Healthy and absolutely delicious, this beet, carrot and pomegranate salad is perfect on its own or as a side. The smooth vinaigrette made with citrus and greek yogurt brightens this colorful, crunchy salad. A few walnuts will add some crunch and round up these wintery flavors.

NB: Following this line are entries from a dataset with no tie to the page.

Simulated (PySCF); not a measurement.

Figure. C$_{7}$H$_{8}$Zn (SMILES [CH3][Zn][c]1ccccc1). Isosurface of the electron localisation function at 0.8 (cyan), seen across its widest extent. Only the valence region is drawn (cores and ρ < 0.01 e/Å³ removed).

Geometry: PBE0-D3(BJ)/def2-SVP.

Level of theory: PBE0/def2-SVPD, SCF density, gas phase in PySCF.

Ingredients list for the beet carrot pomegranate salad
Serves 2:
For the Salad
- 1 raw beet root, trimmed and peeled
- 3 carrots, peeled
- A handful of pomegranate seeds
- A handful of walnuts, shelled
For the Vinaigrette
- 1/4 cup greek yogurt
- 1/4 cup fresh tangerine or orange juice
- 2 tablespoons apple cider vinegar
- Dried herbs (thyme, oregano, rosemary…)
- Salt and pepper
- 1/4 cup extra-virgin olive oil
Directions
Make the salad:
1. Julienne the carrot and beet. If you don’t have a julienne peeler, very thinly slice carrot and beet lengthwise into strips using a mandoline or a sharp knife.
2. Arrange beets, carrot, pomegranate seeds and walnut in individual serving bowls.
Make the vinaigrette:
1. Combine all the ingredients in a small glass bottle or a mason jar and shake vigorously to emulsify the vinaigrette.
2. Toss carrot, beets, pomegranate seeds and walnut with vinaigrette in each individual bowls and serve immediately.